A study by engineers from the University of New South Wales proposes a freeway network design with exclusive lanes for autonomous vehicles (AVs).
Using computer modelling of mixed scenarios, they found dedicated lanes significantly improved the overall safety and traffic flow in a hybrid network of pedestrians, cyclists, automated vehicles and legacy vehicles, the study published in the Journal of Transportation Research Part C: Emerging Technologies.
If the road and transport network is not prepared for these vehicles when they enter the market, it will significantly hinder the travel experience of all road users, lead author Dr Shantanu Chakraborty from UNSW School of Civil and Environmental Engineering says.
“Traffic congestion costs the economy billions of dollars every year in all the extra time spent commuting. The proposed model will help minimise interaction with legacy vehicles and reduce overall congestion on the road,” he says.
“The mix of autonomous vehicles and legacy vehicles will cause issues on the road network unless there is proper modelling during this transition phase. If we get caught out and we’re not ready, we won’t reap the full benefits of the technology behind these autonomous vehicles.”
Adding an exclusive lane for autonomous vehicles means removing a lane from legacy drivers – so this may cause a little disruption, he says.
“If you look at our existing network, we already have something similar with dedicated bus lanes – so we’re not reinventing the wheel here.
“Freeways are also the best network of car lanes to trial as they have dedicated entry and exit points where drivers can automatically switch on and off their automated features.”

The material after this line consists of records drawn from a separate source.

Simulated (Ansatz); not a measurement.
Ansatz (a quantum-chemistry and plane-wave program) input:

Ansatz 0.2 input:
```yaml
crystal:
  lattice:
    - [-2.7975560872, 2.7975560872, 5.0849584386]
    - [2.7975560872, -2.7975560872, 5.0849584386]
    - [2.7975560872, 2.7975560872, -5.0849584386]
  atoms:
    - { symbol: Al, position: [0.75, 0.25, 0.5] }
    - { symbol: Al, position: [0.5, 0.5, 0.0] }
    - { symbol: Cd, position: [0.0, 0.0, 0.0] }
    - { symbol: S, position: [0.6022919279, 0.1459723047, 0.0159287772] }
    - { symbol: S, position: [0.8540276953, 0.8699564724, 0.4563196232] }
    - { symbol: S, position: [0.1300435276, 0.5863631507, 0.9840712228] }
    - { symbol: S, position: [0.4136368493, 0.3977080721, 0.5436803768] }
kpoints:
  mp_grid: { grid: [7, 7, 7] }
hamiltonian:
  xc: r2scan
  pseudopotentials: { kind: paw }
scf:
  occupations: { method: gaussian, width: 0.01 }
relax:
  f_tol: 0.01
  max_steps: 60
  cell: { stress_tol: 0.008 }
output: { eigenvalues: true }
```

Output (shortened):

AVs not only have the potential to provide cost-effective mobility options, but road users can reap the benefits of reduced congestion.
Chakraborty says road users can activate the autopilot features of their vehicles while they are in these exclusive lanes. The automation of movement of the vehicles means the flow of traffic would significantly improve in these lanes as drivers are not solely relying on their attention and reaction time to traffic conditions.
“Say you’re sitting in traffic and the traffic light turns green, the driver doesn’t instantaneously take off that second; there is usually a response time before you press on the pedal and the car moves,” he says.
“Then the driver behind you reacts and so forth and by this stage, there has been some time passed.
“However, with autonomous vehicles, the movement is more coordinated because the vehicles are fitted with sensors. When the signal turns green, all the vehicles move simultaneously which will improve traffic flow and reduce congestion.”
Chakraborty says variable signboards could be used to change the lane designation based on the traffic condition at the time. This will mean during peak hours roads can be used more efficiently depending on the traffic conditions at the time.
“Our modelling accounts for changing traffic conditions. For example, during non-peak hour times when we don’t need a lane for autonomous vehicles, we can have all lanes open for legacy vehicles,” he says.
“Due to the minimal infrastructure, our proposed model also has the potential to design ramp metering for freeway networks to help regulate the flow of traffic during peak hours.”
Similar to existing high-occupancy lanes, transit lanes or T2 or T3 lanes, a fine can be applied when drivers of legacy vehicles enter AV dedicated lanes, Chakraborty says.
“Like any other road rules, we can only trust that drivers obey the signs and road rules.”
Chakraborty won the Aspire Award in UNSW’s Three Minute Thesis competition last year, presenting his work on lanes for self-driving vehicles.